Ethical consumption in a materialistic world

This summer, I had the opportunity to go to sleepaway camp for seven—yes, seven!— weeks. I packed my life into two black duffel bags and set out for Oconomowoc, Wis.. While I was packing, I had to choose which of my beloved clothes to bring with me. I ended up bringing most of my wardrobe, but I wondered if it would be enough. Spoiler alert: it certainly was enough. 

The two months I spent there were formative in the ways that one would expect, but there were also unexpected life lessons. The main one: I don’t need more clothing.

The only thing that could possibly rival my intense eco-anxiety was my love of fashion. I wasn’t worried about staying on-trend. I saw fashion as a way to express myself. To some extent, I still do. I often shopped in ways that were as sustainable as possible. I thrifted lots of my clothing, which was how I justified the continual growth of my wardrobe.

In the midst of our eco-crisis, I listened to many conversations about how to make consumption more ethical. This meant gentrifying thrift stores, buying incredibly expensive sustainable clothing or shopping on Poshmark and Depop. And while these options are better than fast fashion, they all have sizable disadvantages. More importantly, these solutions are all predicated on the idea that we must continue to consume as rapidly as we have in the past.

The most ethical way to consume is to do less of it. 

On the way home from camp, I realized that I didn’t need any more clothing. I lived with a finite number of clothing for seven weeks and nothing terrible happened. 

However, everything was different at home. I got back on social media, and I was once again bombarded with the desire to buy. I was reintroduced to the fashion accounts that I followed on Instagram. I felt the pressure to not repeat my outfits, something that I had heard a lot of fashion influencers talk about. They felt that when an article of clothing had been worn once, it could never again be featured on their Instagram. 

Luckily, I am not an influencer. After not shopping for almost two months, I learned that nobody is particularly invested in what I choose to wear on any given day. I don’t have millions of followers watching me, waiting for me to set the trends. Although a lot of people may wish they had the fame of celebrities, I feel grateful for the lack of pressure. I can wear the same hoodie every day, and people will not care. 

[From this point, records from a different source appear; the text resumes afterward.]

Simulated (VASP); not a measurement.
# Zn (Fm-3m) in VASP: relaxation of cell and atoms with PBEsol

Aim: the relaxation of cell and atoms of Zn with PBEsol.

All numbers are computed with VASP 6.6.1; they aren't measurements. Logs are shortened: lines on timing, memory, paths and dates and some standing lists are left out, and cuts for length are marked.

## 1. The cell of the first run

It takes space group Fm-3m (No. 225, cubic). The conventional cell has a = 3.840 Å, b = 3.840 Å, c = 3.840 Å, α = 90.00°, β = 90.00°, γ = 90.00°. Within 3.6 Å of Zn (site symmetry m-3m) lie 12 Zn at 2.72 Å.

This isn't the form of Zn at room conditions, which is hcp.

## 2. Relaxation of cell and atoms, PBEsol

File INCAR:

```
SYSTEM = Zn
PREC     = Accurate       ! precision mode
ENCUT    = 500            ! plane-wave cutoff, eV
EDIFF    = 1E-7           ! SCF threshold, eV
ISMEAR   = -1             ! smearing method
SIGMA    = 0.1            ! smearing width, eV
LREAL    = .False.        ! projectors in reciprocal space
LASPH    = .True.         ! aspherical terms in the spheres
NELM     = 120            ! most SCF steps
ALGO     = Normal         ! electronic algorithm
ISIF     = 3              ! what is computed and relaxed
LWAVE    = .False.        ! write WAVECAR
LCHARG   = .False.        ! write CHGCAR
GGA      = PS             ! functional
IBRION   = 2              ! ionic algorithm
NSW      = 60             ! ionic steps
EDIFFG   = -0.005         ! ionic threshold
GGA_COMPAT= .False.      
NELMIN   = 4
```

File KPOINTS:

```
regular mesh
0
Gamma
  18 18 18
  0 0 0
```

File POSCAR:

That brings me to my current plan. I am trying to truly test the limits of how little my clothing matters. Since I have gotten home from camp, I have been on a mission to stop shopping. It’s a process, as is any radical change. However, I’m enjoying myself. I’ve been unfollowing fashion influencers, trying to generally spend less time on social media and avoid going to the mall. When the time comes for a clothing upgrade, I will try to invest in high-quality pieces that will last a lifetime (or close to it).

Changing my mindset has been a challenge, and I am nowhere near done. I am already feeling accomplished. Every time I resist the urge to buy, I realize that the earth is thanking me (and my bank account, too).